How do companies boost market share?  

Business News | 16 Oct |

Market share is a luxury that only established companies can really afford to focus on, but it’s by no means a frivolous endeavor. A company’s market share is the percentage that it controls of the total market that exists for its goods or services. If it has a market share of 100%, it has a monopoly. If it has a market share of 50%, it’s still incredibly powerful.

Calculating Market Share

Market share is calculated simply by measuring the percentage of sales that a company makes compared to the market as a whole. For example, if a company sells $500 worth of product and the national market is worth $10,000, the company has 5% of the market share. There’s little reason not to want to increase this market share; other companies will constantly be trying to increase theirs and market share is a zero-sum game. Having a higher market share gives players a competitive advantage, as they will be able to take greater advantage of economy of scale to receive better prices from suppliers, increase their buyer power and decrease the overall cost of production per unit.

Strategies to Boost Market Share

When companies look to boost their market share, there are many strategies they can employ.

One strategy is boosting customer loyalty as this will help to prevent customers from leaving your brand and settling with a competitor. If you don’t work at increasing customer loyalty, your competitor might, which will mean you might never get them back. There are many examples of ways of improving customer loyalty, such as when HP built a new global reward program. According to the web design agency in New York who built their website for them, creating a digital loyalty program that offered points and bonuses for every purchase led to 56% of all customers being repeat customers by six months.

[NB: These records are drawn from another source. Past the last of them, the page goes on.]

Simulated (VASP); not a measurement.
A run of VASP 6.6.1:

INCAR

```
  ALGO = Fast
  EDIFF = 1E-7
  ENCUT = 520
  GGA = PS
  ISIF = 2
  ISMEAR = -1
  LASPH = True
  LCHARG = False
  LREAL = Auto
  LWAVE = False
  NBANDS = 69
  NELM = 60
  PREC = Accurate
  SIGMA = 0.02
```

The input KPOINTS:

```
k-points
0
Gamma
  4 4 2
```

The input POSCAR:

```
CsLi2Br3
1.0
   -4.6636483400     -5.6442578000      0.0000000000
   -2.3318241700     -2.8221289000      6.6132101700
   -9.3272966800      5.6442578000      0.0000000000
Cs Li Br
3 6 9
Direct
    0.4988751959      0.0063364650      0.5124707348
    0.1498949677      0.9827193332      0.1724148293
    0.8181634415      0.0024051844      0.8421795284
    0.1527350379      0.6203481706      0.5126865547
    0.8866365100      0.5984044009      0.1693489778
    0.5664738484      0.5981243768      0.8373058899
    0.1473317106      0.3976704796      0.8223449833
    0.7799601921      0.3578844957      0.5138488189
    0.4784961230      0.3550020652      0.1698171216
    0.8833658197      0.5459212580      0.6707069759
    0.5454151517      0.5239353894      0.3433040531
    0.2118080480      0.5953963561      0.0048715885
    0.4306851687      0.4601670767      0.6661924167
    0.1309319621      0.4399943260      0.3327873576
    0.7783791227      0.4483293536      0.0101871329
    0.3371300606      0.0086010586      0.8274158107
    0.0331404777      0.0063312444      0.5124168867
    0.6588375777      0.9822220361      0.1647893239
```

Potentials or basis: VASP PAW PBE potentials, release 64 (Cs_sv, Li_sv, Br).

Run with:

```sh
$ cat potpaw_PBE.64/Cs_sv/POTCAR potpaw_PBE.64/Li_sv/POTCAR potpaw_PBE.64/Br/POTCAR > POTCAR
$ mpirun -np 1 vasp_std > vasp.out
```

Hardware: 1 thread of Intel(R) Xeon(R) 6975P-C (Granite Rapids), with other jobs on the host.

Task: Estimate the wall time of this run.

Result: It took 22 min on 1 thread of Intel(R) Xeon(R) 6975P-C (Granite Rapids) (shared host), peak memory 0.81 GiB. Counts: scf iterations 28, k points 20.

Another way to increase market share is simply by innovating more than competitors. When a firm markets a new technology or an innovation on the market-standard product, anybody who wants to be at the forefront of innovation has to buy from that company regardless of where their brand loyalties lie. This allows a company to quickly capture market share from competitors – a great example being Apple. Apple did make some innovations, but they were mainly just great at marketing the market’s innovations like they were company-specific. This led to floods of consumers flocking to Apple so that they didn’t miss out on the new and exciting consumer tech and soon Apple became the most profitable company in the world.

In order to keep market share high, it helps for companies to have more skilled and more engaged employees. For that reason, company culture can have an impact on market share. Having good employees working for the company will reduce wasted time and money spent onboarding or finding new employees, instead allowing a company to focus more on their offering.

Another simple strategy that companies use to increase market share is simply to acquire a competitor.